The broader S&P 500 fell 2 percent, and the tech-heavy Nasdaq dropped 2.8 percent.
Analysts and economists have said the Democratic takeover of the U.S. House, by a wider margin than expected, will have little effect on market confidence in business, since the Republican-controlled Senate and White House are unlikely to agree to onerous legislation and Trump-appointed regulators will continue to wield power. Democrats have, however, indicated that they will use their House majority to step up oversight of the White House, which they say Republican incumbents failed to do.
Still, there has been virtually no suggestion from anyone other than the president that Congressional oversight of his White House is disturbing the market.

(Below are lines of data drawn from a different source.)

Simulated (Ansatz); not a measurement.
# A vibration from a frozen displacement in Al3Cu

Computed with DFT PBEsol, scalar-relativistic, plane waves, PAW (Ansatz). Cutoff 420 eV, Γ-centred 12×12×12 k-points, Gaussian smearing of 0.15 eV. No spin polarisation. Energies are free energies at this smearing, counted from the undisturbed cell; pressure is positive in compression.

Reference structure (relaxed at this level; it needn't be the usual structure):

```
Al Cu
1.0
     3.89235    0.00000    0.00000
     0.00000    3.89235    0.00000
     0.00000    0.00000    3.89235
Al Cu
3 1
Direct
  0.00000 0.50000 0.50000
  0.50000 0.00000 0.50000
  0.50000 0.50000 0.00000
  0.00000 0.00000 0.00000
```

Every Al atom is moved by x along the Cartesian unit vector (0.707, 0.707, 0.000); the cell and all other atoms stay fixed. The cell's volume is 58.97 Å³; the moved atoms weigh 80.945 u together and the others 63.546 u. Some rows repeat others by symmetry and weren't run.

One result of the election that is causing unease is the risk that a divided Congress won’t approve Trump’s overhaul of the North American Free Trade Agreement, Tony Roth, chief investment officer for Wilmington Trust, told the Washington Examiner. That would increase the obstacles to completing a trade deal with China, where American tariffs on $250 billion of imports are pushing up supply costs for U.S. businesses.
Trump’s broader trade disputes, including the threat of more duties on Chinese goods, coupled with rising interest rates that have strengthened the U.S. dollar and pinched American companies doing business overseas, are eroding the confidence generated by a solid underlying global economy, Roth said.
“The signals have been so confusing for so long now that the market is just over-reacting,” he said. “I don’t think the market will find the direction it’s looking for until sometime in the first half of next year. It’s going to depend on the ability of government to act in a bipartisan way on some key initiatives” such as approving the U.S. trade agreement with Canada and Mexico and setting aside funds for highway and bridge upgrades.
With such steps, “there’s lots of upside in this market from these relatively slow levels,” he added. “We’re not going to know the answers to these questions for two or three months at a minimum.”